A month ago, Roy Hodgson cut a forlorn dash. Here was a man isolated and friendless at Anfield. It was a shame to see one of English football's confirmed gents looking so sorry for himself, his face wracked with mental pain, his body language agitated, his public statements beginning to lose sense. But when the end came, it was no surprise and, among the disappointment, there must have been relief for Hodgson.
At Liverpool, shoots of recovery are highly apparent, as Kenny Dalglish reclaims what most believed was his right, with Hodgson only a temporary tenant of the throne. The Kop has what it wants and is enjoying itself again.
Now surely only the hardest of Scouse hearts would not wish their former boss good luck in his new job? They may have flown in the face of their repeated pledges to always back a boss, and many still yearned for the martinette charms of Rafael Benitez, but Hodgson entered a club in turmoil, a team without direction. He was unable to turn matters around and better men would have suffered a similar fate. Some bad decisions were made, and he failed to strike up any relationships that could pull him through the difficult times. Whether he has recovered from the experience is likely to be a repeated question.
A chance for Roy's redemption has arrived sooner than expected at West Bromwich Albion, and against the expectation that Chris Hughton would be the man to succeed Roberto Di Matteo. Hughton had looked nailed on, with bookmakers closing their market on his arrival at the Hawthorns. An about turn has occurred, the stumbling block seemingly centring around the former Newcastle manager's desire to bring in Colin Calderwood and Paul Barron as his wingmen.
Hughton's proposed coaching structure flew in the face of what owner Jeremy Peace and sporting and technical director Dan Ashworth see as the model to follow. After his Newcastle experiences, Hughton has perhaps had too much of interference from above to accept a further lack of self determination. Hodgson, meanwhile, having managed on the continent, and worked for the strong-willed likes of Massimo Moratti at Inter Milan and Mohammed Al-Fayed at Fulham, probably felt able to cope with such an approach, and is given the title of "head coach".

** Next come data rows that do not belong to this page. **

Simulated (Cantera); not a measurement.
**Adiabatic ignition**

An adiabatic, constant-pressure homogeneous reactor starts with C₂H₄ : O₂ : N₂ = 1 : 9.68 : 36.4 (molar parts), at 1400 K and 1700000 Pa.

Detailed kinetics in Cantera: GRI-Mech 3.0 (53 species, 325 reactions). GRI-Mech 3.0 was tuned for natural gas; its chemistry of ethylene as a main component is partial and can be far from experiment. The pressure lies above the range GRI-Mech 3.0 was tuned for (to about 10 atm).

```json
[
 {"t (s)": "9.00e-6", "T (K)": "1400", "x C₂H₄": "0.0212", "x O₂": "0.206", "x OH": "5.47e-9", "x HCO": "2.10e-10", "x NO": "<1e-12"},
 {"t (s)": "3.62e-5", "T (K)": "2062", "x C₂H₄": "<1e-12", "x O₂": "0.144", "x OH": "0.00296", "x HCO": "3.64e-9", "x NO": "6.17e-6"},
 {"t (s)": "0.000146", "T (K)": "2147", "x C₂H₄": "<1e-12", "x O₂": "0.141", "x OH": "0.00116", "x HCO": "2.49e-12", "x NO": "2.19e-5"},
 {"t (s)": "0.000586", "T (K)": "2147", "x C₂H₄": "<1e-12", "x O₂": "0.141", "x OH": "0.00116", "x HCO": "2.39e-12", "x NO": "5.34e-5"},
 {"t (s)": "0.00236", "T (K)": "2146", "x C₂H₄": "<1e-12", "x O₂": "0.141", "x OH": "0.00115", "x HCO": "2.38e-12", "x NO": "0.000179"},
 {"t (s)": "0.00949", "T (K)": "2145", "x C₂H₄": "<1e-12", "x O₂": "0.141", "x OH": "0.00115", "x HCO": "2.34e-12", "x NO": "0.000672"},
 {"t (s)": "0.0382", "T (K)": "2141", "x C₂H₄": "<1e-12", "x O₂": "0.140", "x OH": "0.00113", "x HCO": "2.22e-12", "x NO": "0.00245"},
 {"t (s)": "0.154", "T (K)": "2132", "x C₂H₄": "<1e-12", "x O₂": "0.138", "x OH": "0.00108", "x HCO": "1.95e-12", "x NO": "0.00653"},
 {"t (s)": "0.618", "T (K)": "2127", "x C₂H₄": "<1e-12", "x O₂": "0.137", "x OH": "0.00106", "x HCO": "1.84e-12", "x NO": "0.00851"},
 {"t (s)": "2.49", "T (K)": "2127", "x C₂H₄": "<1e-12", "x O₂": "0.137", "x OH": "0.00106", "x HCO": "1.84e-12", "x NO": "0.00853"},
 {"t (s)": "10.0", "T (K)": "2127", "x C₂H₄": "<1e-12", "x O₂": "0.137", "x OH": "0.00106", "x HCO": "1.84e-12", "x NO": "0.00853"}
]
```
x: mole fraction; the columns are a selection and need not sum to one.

A contract until June 2012 suggests this is not a long-term appointment and it seems that Ashworth and Peace may favour a passing of the honour on to Michael Appleton once that tenure is done. Appleton had been expected to be in a caretaker role for rather longer than just Saturday's crucial six-pointer against West Ham United, and is highly regarded. But, at 35, his playing career having been ended by injury in 2003 and a coaching career mounted since, the future is expected to be his. It would have been too much of a risk to expose him to what looks like a perilous relegation battle.
Here, Hodgson has pedigree, having hauled Fulham from the very precipice of a drop into the Championship in 2007-08 when replacing Lawrie Sanchez between Christmas and New Year. Fulham were in a far worse position than the Baggies are now, with far fewer positives to take from their season. Di Matteo's removal comes after a juddering fall from the heights of winning at Arsenal and being the only team so far to escape Old Trafford with a point.
Di Matteo's departure was still a surprise, but Peace and Ashworth have taken a now tried and trusted approach in making a change when a series of vital and winnable games approach. Dalglish has benefitted from the same at Liverpool and now has four wins in a row to his name. Hodgson faces a run of fixtures that will likely decide their fate. After the Hammers come Wolves, Stoke and Birmingham, and West Brom's bigwigs are hoping for the bounce that a new manager often brings.
There is talk that West Brom have abandoned footballing principles in going for Hodgson. His approach is certainly defensive away from home, with defenders sitting deep in their own half and did not fit a team like Liverpool, expected by their fans to attack, attack, attack - though a conservative outlook was often accepted from Benitez. However, Fulham fans will tell you that their team played some of their finest football under him, and Danny Murphy was a player particularly allowed to demonstrate his flair.
Hodgson is still a considerable risk. He has had failures before; do not mention him within earshot of Bristol City fans of a certain vintage, for example, and there are likely to be residual effects of his Liverpool experience. A lingering question remains: can a man of 63 who has just suffered the greatest reverse of his professional career recover his mojo in just a month?